Santos will evaluate and perform appraisal work for the potential storage of carbon dioxide in the offshore Carnarvon and Bonaparte basins, off the coast of Western Australia.

The Australian company has been awarded permits G-9-AP and G-11-AP that will enable it to pursue potential carbon capture and storage (CCS) opportunities with its joint venture partners.

In the Carnarvon basin, the permit creates potential new acreage for CCS beyond Santos’ Reindeer fields, where it has plans for a Western Australia CCS hub at Reindeer and Devil Creek.

The second permit is larger, covering more than 26,000 square kilometres in the Bonaparte basin, near to the operator’s Bayu-Undan CCS project, which with touted storage capacity of up 10 million tonnes per annum has the potential to be one of the largest such projects in the world.

The Bayu-Undan CCS project is currently in the front-end engineering and design phase.

Santos chief executive Kevin Gallagher said the two new permits build on the company’s CCS strategy and have the potential to yield additional CCS opportunities.

“Carbon capture and storage is critical for the world to reduce emissions and in line with Santos’ net-zero Scope 1 and 2 equity-share emissions by 2040 target, we are committed to looking at all options for CCS capabilities,” said Gallagher.
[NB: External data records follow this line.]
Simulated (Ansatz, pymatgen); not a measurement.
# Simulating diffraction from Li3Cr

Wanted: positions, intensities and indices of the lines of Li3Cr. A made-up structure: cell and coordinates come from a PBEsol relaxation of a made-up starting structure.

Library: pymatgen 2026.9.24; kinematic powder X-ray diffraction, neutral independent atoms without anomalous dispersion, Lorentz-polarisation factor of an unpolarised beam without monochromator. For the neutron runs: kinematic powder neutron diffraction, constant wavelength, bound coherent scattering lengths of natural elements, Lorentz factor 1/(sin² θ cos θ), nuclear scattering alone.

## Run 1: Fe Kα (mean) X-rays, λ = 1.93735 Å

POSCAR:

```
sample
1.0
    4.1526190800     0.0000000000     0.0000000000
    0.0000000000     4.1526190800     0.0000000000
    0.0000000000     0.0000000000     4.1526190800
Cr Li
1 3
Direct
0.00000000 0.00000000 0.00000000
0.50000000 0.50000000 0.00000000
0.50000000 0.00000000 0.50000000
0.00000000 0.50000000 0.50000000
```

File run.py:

“Santos is working towards developing its three hub CCS strategy across our operating footprint in Australia and Timor-Leste, and the award of these permits represents further demonstration of our commitment to that strategy.”

The company’s first CCS project — at Moomba onshore Australia — is already 20% complete. Moomba has 100 million tonnes of CO2 storage capacity.

Global scale

“At Santos, we have the technology, infrastructure and knowledge to be able to deliver low-cost CCS competitively on a global scale. We know a large scale-up of CCS is required to meet the world’s climate objectives,” added Gallagher.

“Working with our partners to assess the storage potential in these permit areas will provide us with a greater understanding of the geology and inform us of the possible storage opportunities.”

Santos has a 50% operated interest in the 3589-square kilometre G-9-AP permit and its sole partner is Chevron, also on 50%. Santos too operates the G-11-AP permit where its co-venturers are US supermajor Chevron with 30% and South Korea’s SK E&S having 20%.

Globally, there are currently 133 commercial CCS projects operational or under development, Santos noted.